Nearly 70 shipping containers filled with clothes, furniture, shoes and electronics slipped off a vessel at the Port of Long Beach this week, leaving officials scrambling to determine what happened.
Port spokesperson Art Marroquin said the ship, Mississippi, was berthed at Terminal G just before 9 a.m. Tuesday when the containers mysteriously fell overboard into the water.
Marroquin added later in the day that the number of containers that fell into the water and on land was 67. He classified the content of the containers as “general cargo.”
Marroquin and other port officials did not respond to questions about the ship. They confirmed, however, that no injuries were reported. Operations were temporarily suspended at the port Tuesday, but were back in action as of Wednesday.
Personnel from the U.S. Coast Guard, as well as the Long Beach Police and Long Beach Fire departments, assisted in efforts to salvage the containers.
A smaller clean-air barge connected to the ship during the incident was damaged by several fallen containers.
The Coast Guard is in the preliminary stages of investigating what caused the incident. Officials from the Coast Guard did not respond to a call for more information.

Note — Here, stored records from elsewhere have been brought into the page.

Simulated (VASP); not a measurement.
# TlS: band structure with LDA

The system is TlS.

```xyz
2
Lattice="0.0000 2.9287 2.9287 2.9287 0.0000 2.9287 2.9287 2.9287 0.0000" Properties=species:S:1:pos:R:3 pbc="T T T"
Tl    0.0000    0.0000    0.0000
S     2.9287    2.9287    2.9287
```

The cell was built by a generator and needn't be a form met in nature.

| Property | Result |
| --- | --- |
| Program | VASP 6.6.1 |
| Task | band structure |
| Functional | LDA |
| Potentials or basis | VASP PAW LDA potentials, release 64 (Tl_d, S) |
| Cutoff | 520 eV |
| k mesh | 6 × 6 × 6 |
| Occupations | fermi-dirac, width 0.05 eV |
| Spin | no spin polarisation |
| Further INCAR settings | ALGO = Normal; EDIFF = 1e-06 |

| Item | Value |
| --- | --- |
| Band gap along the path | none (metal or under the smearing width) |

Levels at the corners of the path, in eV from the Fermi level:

Port officials have described the event as an “accident” but have not provided additional details.
A 500-yard safety zone was secured around the Mississippi by the Coast Guard, which has produced safety broadcasts every hour alerting nearby ships of the potential safety hazards.
An online site dedicated to tracking ships says the Mississippi flies under a Portuguese flag and was last docked in China two weeks ago.
The incident happened only four days after the port was named the Best West Coast seaport in North America for a seventh straight year by the trade publication Asia Cargo News.
The port handles more than 9 million 20-foot containers per year from 2,000 vessels, moving one-fourth of all containers on the West Coast.